It’s 8 p.m., her girls are in bed, and Katie O’Hagan stands before the blank canvas in her cluttered, 90-square-foot studio with her dog, Seamus. “Painting is a solitary process that I want to get totally lost in,” she says.
“I want to sing along to the music, talk to my dog, talk to myself, curse at my painting if it doesn’t cooperate. It sounds selfish, but I don’t want to have to think about another person, make small talk or give breaks. Besides, I’m pretty sure a model who’d agree to work during my typical hours of 8 p.m. to 3 a.m. would be kind of expensive.”

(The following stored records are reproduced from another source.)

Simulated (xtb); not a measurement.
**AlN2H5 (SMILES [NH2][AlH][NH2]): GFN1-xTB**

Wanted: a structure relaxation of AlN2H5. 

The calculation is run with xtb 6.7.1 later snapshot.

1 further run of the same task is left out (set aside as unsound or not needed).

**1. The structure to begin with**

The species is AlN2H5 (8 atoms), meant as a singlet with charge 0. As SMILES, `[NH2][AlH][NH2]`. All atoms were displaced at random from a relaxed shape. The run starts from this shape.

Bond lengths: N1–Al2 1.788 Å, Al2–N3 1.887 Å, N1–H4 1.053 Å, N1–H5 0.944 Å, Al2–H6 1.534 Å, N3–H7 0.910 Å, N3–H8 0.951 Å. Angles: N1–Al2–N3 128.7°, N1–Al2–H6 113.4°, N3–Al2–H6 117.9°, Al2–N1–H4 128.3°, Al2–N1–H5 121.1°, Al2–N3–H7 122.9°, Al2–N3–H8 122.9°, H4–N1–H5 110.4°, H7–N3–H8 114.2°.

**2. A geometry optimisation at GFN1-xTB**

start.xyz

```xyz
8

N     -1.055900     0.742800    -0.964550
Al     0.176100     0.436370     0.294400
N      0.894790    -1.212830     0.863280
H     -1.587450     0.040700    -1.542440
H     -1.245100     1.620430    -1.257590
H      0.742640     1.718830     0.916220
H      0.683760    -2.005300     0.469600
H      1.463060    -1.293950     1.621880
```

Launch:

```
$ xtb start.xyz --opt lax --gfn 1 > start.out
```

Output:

For the next 15 or so minutes, referring at times to several of the 10 photos on the monitor next to her easel, O’Hagan waves her hands around, measures proportions in the air and doesn’t make any marks. The placement of that first element is important, and — with no detailed drawing to refer to and no block-in on the canvas — she’s still considering where to begin. If this energetic long-distance runner had room to pace and if it would help hasten that first stroke, she would. Impatient, she finally takes her brush and starts to paint — her subject’s right eye.
“Once the eye is totally accurate,” she says, “I know I can place everything else correctly.” In four or five hours she completes the “first pass” on the head. Then, usually in subsequent sessions, using more paint and moving more quickly, she proceeds to block in and paint the larger shapes of color in the figure and background, in no particular order, sometimes holding out the paintbrush horizontally and vertically to help her eyeball the proportions.
It was a circuitous path O’hagan followed to becoming an artist. Growing up on the northern coast of Scotland, she spent more time drawing on her textbooks and folders than studying, but she didn’t take an art class until her final year of high school. Art teacher Fergus mather noticed a poster she’d drawn for a competition and convinced her that she could get into art school. “I didn’t have any better plans,” says O’Hagan, “so I dropped math, which I hated anyway, and switched to art.”
O’hagan did end up going to Edinburgh College of Art but never felt she fit in. “I’d only done drawings and a few pastels,” she says, “and I wanted to learn how to paint, but I was totally intimidated by the painting department.” She didn’t understand most of the conceptual work people were doing. “None of it seemed accessible,” she says, “and I knew my mind would never work that way.”
So she took design classes, studied metalworking and silversmithing — and never actually touched a paintbrush in art school. When she graduated in 1993, she moved immediately to New York City “with no clear plan, no job, no apartment and about $600” in her pocket. She got on her feet quickly and spent the next decade working mainly in the film and television industries and enjoying a busy social life.
That entire time O’hagan was “dogged by a frustrating, indefinable creative impulse,” but she had no idea what form it should take. she tried screenplay writing and playing fiddle in a band, but nothing seemed quite right. “I’d occasionally sketch friends as a party trick,” she says, “but other than that, I didn’t think about art.” Her life slowed down a bit after she had her two daughters. The family moved out of the city, and she quit work to stay home. “Although I loved being a mom,” she says, “I quickly got restless with the domestic routine and found myself doodling on bits of paper and sketching fruit or whatever else was lying around.”
In 2004, on a whim, she decided to try painting and bought her first set of oils. “I did a portrait of a friend’s son,” she says, “and took…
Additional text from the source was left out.